Immediately upon taking charge of the Met’s live programming three years earlier, Tomer started shaking up the prestigious if staid musical agenda of an institution long considered the pinnacle of American high culture. Jettisoning much of the museum’s schedule of classical chamber music and solo recitals, she broadened the scope of the Met’s venerable concert series, and sought out cutting-edge contemporary performers to engage with the museum’s collection during year-long residencies.
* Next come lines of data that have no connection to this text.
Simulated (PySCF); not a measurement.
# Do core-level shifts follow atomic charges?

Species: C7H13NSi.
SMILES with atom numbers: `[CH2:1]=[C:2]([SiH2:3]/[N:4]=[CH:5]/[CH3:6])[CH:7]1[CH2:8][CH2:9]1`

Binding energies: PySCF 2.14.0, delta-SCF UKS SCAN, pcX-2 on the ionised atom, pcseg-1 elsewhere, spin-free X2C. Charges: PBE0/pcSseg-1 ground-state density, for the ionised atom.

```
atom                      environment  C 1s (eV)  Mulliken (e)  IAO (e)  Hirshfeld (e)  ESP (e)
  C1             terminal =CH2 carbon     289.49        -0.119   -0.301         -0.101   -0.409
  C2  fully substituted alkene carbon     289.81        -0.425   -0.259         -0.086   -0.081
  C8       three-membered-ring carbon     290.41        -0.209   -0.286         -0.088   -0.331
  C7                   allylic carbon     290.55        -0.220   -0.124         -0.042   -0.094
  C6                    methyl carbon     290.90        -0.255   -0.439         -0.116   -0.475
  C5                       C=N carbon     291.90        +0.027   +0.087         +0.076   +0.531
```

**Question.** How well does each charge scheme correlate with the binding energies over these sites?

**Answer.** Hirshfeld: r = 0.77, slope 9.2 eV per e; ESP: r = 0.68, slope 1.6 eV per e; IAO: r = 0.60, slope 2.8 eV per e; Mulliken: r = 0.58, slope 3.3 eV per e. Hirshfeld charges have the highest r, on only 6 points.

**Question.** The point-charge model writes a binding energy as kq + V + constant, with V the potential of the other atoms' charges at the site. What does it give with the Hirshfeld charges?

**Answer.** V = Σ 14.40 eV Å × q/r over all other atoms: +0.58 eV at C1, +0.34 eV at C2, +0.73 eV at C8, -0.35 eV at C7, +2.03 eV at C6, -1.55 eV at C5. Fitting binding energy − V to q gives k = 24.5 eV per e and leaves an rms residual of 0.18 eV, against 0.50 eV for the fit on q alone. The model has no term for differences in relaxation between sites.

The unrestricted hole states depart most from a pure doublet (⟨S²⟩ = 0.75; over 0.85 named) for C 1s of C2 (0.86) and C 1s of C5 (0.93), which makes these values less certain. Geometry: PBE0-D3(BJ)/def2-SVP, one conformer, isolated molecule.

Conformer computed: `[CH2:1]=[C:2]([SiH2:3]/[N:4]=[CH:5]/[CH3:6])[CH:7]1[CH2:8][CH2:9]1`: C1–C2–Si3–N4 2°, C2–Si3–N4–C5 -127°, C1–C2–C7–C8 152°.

In a post on the “Met Museum Presents” blog announcing Iyer’s appointment, Tomer took pains to present him not as the jazz musician who breaches the citadel of art, but as an artist who transcends the old, rigid musical categories. Iyer’s selection was the result of a very specific set of criteria, including “his stature within his field, diversity of work, collaborative curiosity and relationship with material culture,” Tomer said. The consensus, arrived at in consultation with various museum colleagues, was simply that “Vijay ticked all the boxes.”
Envisioning his role at the museum, Iyer, 44, also focused on the opportunity it provided to explore the multifarious facets of his musical identity. “I didn’t have to be one kind of person, not just ‘the guy who played jazz,'” he said. “It’s not that I had an overall vision of what to do, it’s more that I didn’t have any sense of limits.”
After kicking off his residency with a trio performance in the shadow of the Met’s Temple of Dendur in March 2015, Iyer offered a Veterans Day performance of “Holding It Down: The Veterans’ Dreams Project,” a visceral multimedia exploration of the post-9/11 lives and dreams of Iraq and Afghanistan war vets which he debuted in 2013. It was a choice that spoke to Iyer’s commitment to bringing his deeply held political principles into the cloistered confines of the Met.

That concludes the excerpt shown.